THE act of witness has always been central to David Park's fiction. Hiss first novel, The Healing explored the traumatic effects on a young boy of seeing his father shot dead by Northern paramilitaries. The boy subsequently befriends an old man whose own response to the Troubles is a compulsion to record each sectarian casualty. For both, it is such witnessing that defines them.
In Stone Kingdoms, it is the powerlessness of the observer in the face of awful deeds which is confronted, and though it is set thousands of miles away from Belfast, it is the 1988 beating and shooting to death of two British soldiers who strayed into the path of a funeral which propels Naomi, Park's central character in this, his third novel, to quit the North for relief work in Africa.
The irony of choosing this particular incident is not lost on the reader. Most of us saw this deed being committed, thanks to television, and that fact alone our witnessing of it makes it more memorable than hundreds of other unseen murders committed in dark alleyways and on Border roads.
But Naomi, the daughter of a Donegal Protestant minister, sees something else during this televised act of barbarism which drives her to despair about her life in the North and to question her calling as a teacher.
So not only has Park swapped his familiar territory of the North for Africa (Somalia, perhaps, or Ethiopia the exact location is not made clear) but he has chosen to write Stone Kingdoms in the first person from the point of view of a woman.

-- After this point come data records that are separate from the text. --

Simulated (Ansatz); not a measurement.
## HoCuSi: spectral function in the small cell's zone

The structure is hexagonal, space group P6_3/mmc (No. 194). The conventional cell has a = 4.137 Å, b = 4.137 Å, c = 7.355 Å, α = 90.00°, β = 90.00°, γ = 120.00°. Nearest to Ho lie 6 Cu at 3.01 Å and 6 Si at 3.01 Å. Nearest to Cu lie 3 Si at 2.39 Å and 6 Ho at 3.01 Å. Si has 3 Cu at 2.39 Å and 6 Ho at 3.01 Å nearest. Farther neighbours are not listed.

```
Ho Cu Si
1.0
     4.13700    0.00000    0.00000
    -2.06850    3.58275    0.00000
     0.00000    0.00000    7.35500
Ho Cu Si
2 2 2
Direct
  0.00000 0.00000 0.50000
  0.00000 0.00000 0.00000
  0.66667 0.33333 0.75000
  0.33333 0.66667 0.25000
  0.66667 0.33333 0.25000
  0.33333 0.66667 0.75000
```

This is always a risky business for a male writer, and I'm not sure that Park quite succeeds. Naomi is a troubling character, anyway, since she is so spectral that the matter of gender hardly matters, and yet, in her tentative relationship with Nadra, a native African teacher whom she becomes intimate with, Park sidesteps the issue of sexuality, which seems, under the circumstances, a little disingenuous.
Stone Kingdoms is a quiet book, almost mute itself, in a strange way. It moves with a stealthy authority, delving deeply into Naomi's composed interior life and her contained only childhood. Her emotional diffidence, coupled with a stubborn resistance, makes one wonder if Park doesn't see her as a symbol of a certain kind of southern Protestant mentality, so under siege that it barely exists.
Naomi is in Africa only a couple of weeks when she witnesses her first horror a starving mother whose baby she takes charge of but who dies shortly afterwards, and is buried without a name, or kin to mourn it.
She is berated for playing God by her superiors, and is taught the byzantine rules and regulations, most of them pretty arbitrary which govern the doting out of international aid.
All of this is very informative, but it has a vaguely documentary air about it, and it is only when Naomi witnesses the aftermath of a village massacre that Park's novel acquires some fictional energy.
Naomi and Nadra are forced to, flee, and it is their tortuous journey on foot cross country which redefines their relationship, from white versus black, First World versus Third World, teacher and student, oppressor and oppressed, and reduces it (or, more accurately, expands it) into a simple equation of one human being loving another.
Their journey ends in tragedy when Naomi is injured in an explosion which leaves her blind. It is not clear if her sightlessness is permanent, but either way it seems a rather bleak verdict that one is blinded if one sees too much.
And yet Stone Kingdoms is not a bleak novel. Park's conclusion, that it is love that can save us from our own barbarity and that love comes in all shapes and forms, applies just as certainly in the North as it does in Africa.
Park has always been a delicate and understated writer, and this book is no exception. He can evoke landscape like a poet and he captures perfectly the dream like stillness of introversion.
However, there were times when this reader longed for a little less muteness, patience and endurance and a little more fire.